That opinion in our country was becoming more and more favourable towards the Spanish Government was strikingly evident during that short London stay at the end of November 1936. By 1938 the Gallup poll showed that 57% of the British were pro-Republic and only 7% positively pro-Franco. In January 1939, it had become 72% for the Republic.
(5) Bernard Knox, Premature Anti-Fascist (1998)
In September I received a letter from my friend John Cornford, the leader of the Communist movement in Cambridge, who had just returned from Spain, where he had fought for a few weeks on the Aragon front, in a column organized by the Partido Obrero de Unificación Marxista, the POUM, a party that was later to be suppressed as too revolutionary. He had returned to England to recruit a small British unit that would set an example of training and discipline (and shaving) to the anarchistic militias operating out of Barcelona. He asked me to join and I did so without a second thought.

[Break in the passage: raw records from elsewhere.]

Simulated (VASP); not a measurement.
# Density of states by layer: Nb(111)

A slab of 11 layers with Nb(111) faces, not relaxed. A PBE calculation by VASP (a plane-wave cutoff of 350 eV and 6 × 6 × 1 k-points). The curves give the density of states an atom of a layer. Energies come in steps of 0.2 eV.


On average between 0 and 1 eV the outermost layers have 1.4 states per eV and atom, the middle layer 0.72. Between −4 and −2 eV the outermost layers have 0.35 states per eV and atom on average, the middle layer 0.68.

I knew no more about Spanish politics and history than most of my fellow-countrymen, that is to say, not much. I had read (in translation) much (but not all) of Don Quixote, and seen reproductions of the great paintings of Velázquez and Goya. I knew that Philip II had married an English reigning Queen - Mary - and on her death claimed the throne of England, but had been defeated when in 1588 he sent the great Armada to invade England and enforce his claim. I knew that the Duke of Wellington had fought a long, hard campaign against Napoleonic armies in Portugal and Spain and that guerrilla (which was to become my military specialty in World War II) was a Spanish word. But I had no real understanding of the complicated situation that had produced the military revolt of July 1936. What I did know was that Franco had the full support of Hitler and Mussolini. In fact, that support had been decisive at the beginning of the war. The military coup had failed in Madrid and Barcelona, Spain's principal cities. Franco's best troops, the Foreign Legion and the Regulares, the Moorish mercenaries recruited to fight against their own people, were cooped up in Morocco, since the Spanish Navy had declared for the Republic. Planes and pilots from the Luftwaffe and the Italian Air Force, in the first military airlift in history, had flown some 8,000 troops across to Sevilla, Franco's base for the advance on Madrid.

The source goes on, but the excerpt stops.